Monday, November 18, 2013
Delving Into Dungeons
If you've been reading this blog over the last year or so, you've been along with me on the ride towards focusing my attentions on mastering a small set of systems. Since deciding that single-system mastery was not for me, I've been working towards assembling a triad of systems, each one meant to scratch a different itch of (very loosely defined) simulationism, gamism, and narrativism.
My simulationist system of choice is Basic Roleplaying; my gamist system of choice is Savage Worlds. I've been running most of my games since 2012 in either of those two systems and each time I do, I feel increasingly sure that I made the right choices in those regards, and feel less and less inclined to run new or unfamiliar systems. I've had a tough time picking the right system to fill that third slot, though.
For a while, I was pretty sure that system was going to be FATE, but that's seeming less and less likely now. Count me as one of those people who just aren't terribly engaged by the system - there's nothing there that really reaches out and grabs me and slaps me across the face until I run a game with it.
Furthermore, there's been a sort of competing agenda for that third system slot outside the GNS triad. Instead, there's been the idea of choosing a dedicated fantasy RPG system as a sort of "my D&D." To that end, I took Pathfinder for an extended test drive, and I've seriously considered B/X D&D. I'll probably buy the Fifth Edition D&D core books when they come out next year, let's be honest. But, again, none of those systems were really capturing my imagination or long-term interest. I've definitely been feeling the itch to get more D&D-style gaming back into my life, though.
A few months back, I picked up a copy of the Dungeon Crawl Classics RPG with some spare trade credit I had with Noble Knight. I gave the system a pass back when it came out in 2010. At that point, I was coming to the end of my initial arc of interest in all things OSR, the DCC RPG just seemed like another in an endless line of retro-clones, and I was feeling completely disinterested in yet another D&D knockoff.
It's a pity, really, that I rushed to judgment, because the DCC RPG was one of the first of that second generation of clones, the ones that weren't merely retreads but spoke with a distinctive voice of their own. Reading through the rulebook now, I was immediately taken in by the game's charms and resolved to run something as soon as I could.

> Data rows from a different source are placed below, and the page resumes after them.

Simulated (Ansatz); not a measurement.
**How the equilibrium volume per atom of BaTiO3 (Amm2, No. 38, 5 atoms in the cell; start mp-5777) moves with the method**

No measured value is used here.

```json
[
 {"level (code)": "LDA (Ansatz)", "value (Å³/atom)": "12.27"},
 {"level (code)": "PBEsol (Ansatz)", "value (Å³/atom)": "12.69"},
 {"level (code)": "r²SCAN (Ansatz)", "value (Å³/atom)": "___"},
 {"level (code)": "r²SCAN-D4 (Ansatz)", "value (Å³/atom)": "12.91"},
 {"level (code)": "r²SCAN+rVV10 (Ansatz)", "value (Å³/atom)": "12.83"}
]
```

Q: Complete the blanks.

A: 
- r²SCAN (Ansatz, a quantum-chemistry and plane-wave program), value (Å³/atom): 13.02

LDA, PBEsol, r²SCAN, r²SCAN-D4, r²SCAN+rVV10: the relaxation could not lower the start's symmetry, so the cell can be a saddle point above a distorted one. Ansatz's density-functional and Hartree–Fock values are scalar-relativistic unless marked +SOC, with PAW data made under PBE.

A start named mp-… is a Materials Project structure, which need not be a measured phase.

Using the excellent "Anomalous Subsurface Environment" sandbox/megadungeon, I did just that, also integrating the LotFP "Tower of the Stargazer" adventure for the infamous character funnel portion of the campaign. The DCC RPG did not disappoint: it dripped with pulpy flavor, and its mechanics were simple enough that integrating material written for other clones, often on the fly, was a snap. (I also adapted some monsters from Raphael Chandler's Teratic Tome.) Check out this list of character deaths amassed over just four sessions of play(!):
Mindus (13 XP; 1st-level Dwarf) – Killed by a Farrago
Cutter Timberbone (12 XP; 1st-level Warrior) – Killed by a Farrago
Kevin Costermonger (9 XP; Costermonger) – Killed by Canus, Lord of the Hounds
Iminix (Gnome Vagrant) – Killed by chess ghost.
Chongrilar (Dwarven Herder) – Blown up.
Manotaur (Con Artist) – Blown up.
Anuk (Caravan Guard) – Blown up.
Kromlek (Gnome Sailor) – Knocked down stairs by gout of blood.
Marquanos (Wizard Apprentice) – Blown up.
Aram (Weaver)- Killed by chess ghost.
Glendale (Healer) – Blown up.
Argosa (Jeweler) – Strangled by animated corpse intestines.
Chemnis (Elven Forester) – Sucked through telescope, transported to far-distant world, consumed by mossmen.
Mo’care (Corn Farmer) – Brained by a Halfling supremacist.
Morghani (Locksmith) – Throat slashed by a Dober-Man.
In the end, though, I let the campaign come to an end and decided to set the DCC RPG back on my shelf, because I've finally found my third system of choice. It quite nicely scratches both my indie-narrativist itch and my "FRPG" itch. Followers of my actual-play blog will probably already have an inkling that that system is Dungeon World, as I posted a recording of a one-shot I ran a few weeks ago.
DW's another case of a system I've been more or less ignoring in spite of the hype, and much like DCC RPG I'm glad I finally decided to give it a look. It works perfectly for that distilled D&D experience I've been looking for. It's also highly mod-able, and my mind is already aglow with whirling, transient nodes of thought careening through a cosmic vapor of invention, which is to say I'm looking forward to getting a more thorough grounding in the basic game so that I can then start hacking it apart and rebuilding it.
But what's even more exciting to me is that DW is built on the so-called "Apocalypse World Engine" - the same system has fueled its eponymous post-apocalyptic adventures, teen angst, monster hunting, and more. It's not quite as much of a "generic" system as BRP or Savage Worlds, but it's close enough for my purposes.
So there we go: three more-or-less generic systems, each scratching a different gaming-experience itch, and one of which is also a "my D&D"-style system. Perfect!
Hopefully the interest and inspiration will hold and I can continue on my path towards system mastery. Considering where I was when I started out on this journey, I've come a long way and feel like it's really helped me focus on and highlight what I enjoy about gaming and what I want out of my gaming experiences.